About
Omnivalence Consulting Group was conceived to separate the signal from the noise when it comes to applications of data science to your enterprise
Life is complicated, and technology shouldn't make it moreso. We believe in the premise of using mathematical rigor and the life of the law to properly model business practices and processes, augmenting potential with the judicious application of correctly specified algorithms.
Alexander Berenbeim
Partner
Alexander Berenbeim is the lead research mathematician and technical consultant. He received a Ph.D. from the University of Illinois at Chicago in Pure Mathematics, an MMath in Pure Mathematics from the University of Waterloo, and an MSc in Management Science and Engineering from Columbia University. As a PhD student, his activities included co-founding and running the Math For The Real World seminar, where he overviewed formal approaches to abstraction of problems for programming in C and OCaml. During his Masters degrees, he also consulted for several organization, among them, MedImpact Healthcare Systems, Inc., Prodigy Network, and the World Science Festival. His research interests in applied model theory and topos theory are reinforced by his broader interests in formal specification theory. Alexander Berenbeim has been fascinated with formal approaches to modeling stories and human behavior since he first started making films.

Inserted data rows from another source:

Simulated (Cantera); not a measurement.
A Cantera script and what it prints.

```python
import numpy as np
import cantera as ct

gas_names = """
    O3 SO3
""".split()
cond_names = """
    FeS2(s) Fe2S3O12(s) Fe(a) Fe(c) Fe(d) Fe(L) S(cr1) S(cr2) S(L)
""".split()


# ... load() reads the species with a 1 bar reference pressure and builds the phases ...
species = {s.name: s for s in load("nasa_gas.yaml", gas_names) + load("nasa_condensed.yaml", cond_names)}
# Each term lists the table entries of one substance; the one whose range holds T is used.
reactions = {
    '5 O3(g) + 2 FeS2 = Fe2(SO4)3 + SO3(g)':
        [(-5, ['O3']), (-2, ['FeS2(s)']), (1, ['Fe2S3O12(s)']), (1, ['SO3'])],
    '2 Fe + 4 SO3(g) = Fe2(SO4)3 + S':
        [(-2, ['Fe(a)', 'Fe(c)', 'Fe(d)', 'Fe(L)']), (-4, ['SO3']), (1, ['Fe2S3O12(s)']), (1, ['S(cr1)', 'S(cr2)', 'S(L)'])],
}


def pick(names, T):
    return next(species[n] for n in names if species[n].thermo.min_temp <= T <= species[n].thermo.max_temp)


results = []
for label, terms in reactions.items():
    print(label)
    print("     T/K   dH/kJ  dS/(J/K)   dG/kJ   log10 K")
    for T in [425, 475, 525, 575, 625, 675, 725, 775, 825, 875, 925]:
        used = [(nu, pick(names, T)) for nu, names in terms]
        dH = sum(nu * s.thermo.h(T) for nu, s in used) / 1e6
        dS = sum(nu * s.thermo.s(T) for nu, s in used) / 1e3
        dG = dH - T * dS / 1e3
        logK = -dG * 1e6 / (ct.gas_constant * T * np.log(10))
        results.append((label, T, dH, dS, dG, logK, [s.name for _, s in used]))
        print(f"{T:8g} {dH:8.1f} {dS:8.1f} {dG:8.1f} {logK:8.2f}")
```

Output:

His technical talks and papers can be found here.
Karman Lucero
Partner
Karman Lucero is the lead legal consultant and strategist for Omnivalence Consulting Group. He is also a Fellow at the Paul Tsai China Center at Yale Law School, which he joined in July 2018 after working for the Data & Society Research Institute and Microsoft’s US Government Affairs Office, where he focused on issues related to artificial intelligence law and policy, telecom law and policy, and criminal justice reform. He received a J.D. from Columbia Law School, where he was a Harlan Fiske Stone Scholar and Editor-In-Chief of the Columbia Journal of Asian Law. As a law student, he studied Chinese administrative and judicial reform at Peking University, interned with the US Treasury’s Office of Foreign Assets Control and the Defense Team of Nuon Chea at the United Nations Assistance to the Khmer Rouge Trials, and also worked for a group of human rights lawyers in Nepal during the drafting of Nepal’s new Constitution. Prior to law school, he was a Teaching Fellow in Manghuai Township in Yunnan with Teach for China. Karman speaks and reads Mandarin Chinese.